This is not true in general, even in characteristic $0$:

**Example.** Let $\alpha = \sqrt[3]{1+\sqrt{8}} \in \mathbb R$, and let $L = \mathbb Q(\alpha)$. The minimal polynomial of $\alpha$ over $\mathbb Q$ is
$$(x^3-1)^2 - 8 = x^6 - 2x^3 - 7.$$
If $\beta = \sqrt[3]{1-\sqrt{8}}$ and $\zeta_3 = e^{2\pi i/3}$, then the roots of $f$ in $\mathbb C$ are
\begin{align*}
\alpha, & & \zeta_3 \alpha, & & \zeta_3^2 \alpha,\\
\beta, & & \zeta_3 \beta, & & \zeta_3^2 \beta.
\end{align*}
Since $L \subseteq \mathbb R$, the only other root that could possibly be in $L$ is $\beta$ (the other ones aren't even in $\mathbb R$). But
$$(1+\sqrt{8})(1-\sqrt{8}) = -7,$$
showing that $(1-\sqrt{8})$ and $(1+\sqrt{8})$ are the primes of $K = \mathbb Q(\sqrt{2})$ above $7$. For distinct principal primes $(p)$ and $(q)$ (to be safe let's say not lying above $(2)$ or $(3)$), the extensions $K(\sqrt[3]{p})$ and $K(\sqrt[3]{q})$ are linearly disjoint (look at ramification behaviour).

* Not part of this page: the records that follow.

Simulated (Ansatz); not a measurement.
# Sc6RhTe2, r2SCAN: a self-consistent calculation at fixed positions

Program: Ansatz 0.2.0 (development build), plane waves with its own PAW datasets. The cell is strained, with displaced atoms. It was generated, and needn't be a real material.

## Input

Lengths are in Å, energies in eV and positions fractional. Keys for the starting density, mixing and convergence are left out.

In particular, $\sqrt[3]{1-\sqrt{8}} \not\in K(\sqrt[3]{1+\sqrt{8}})$, so $\alpha$ is the only root of $f$ in $L$. On the other hand, $\sqrt{8} = \alpha^3 - 1$ is a polynomial in $\alpha$, and its minimal polynomial $x^2 - 8$ has two roots in $L$. $\square$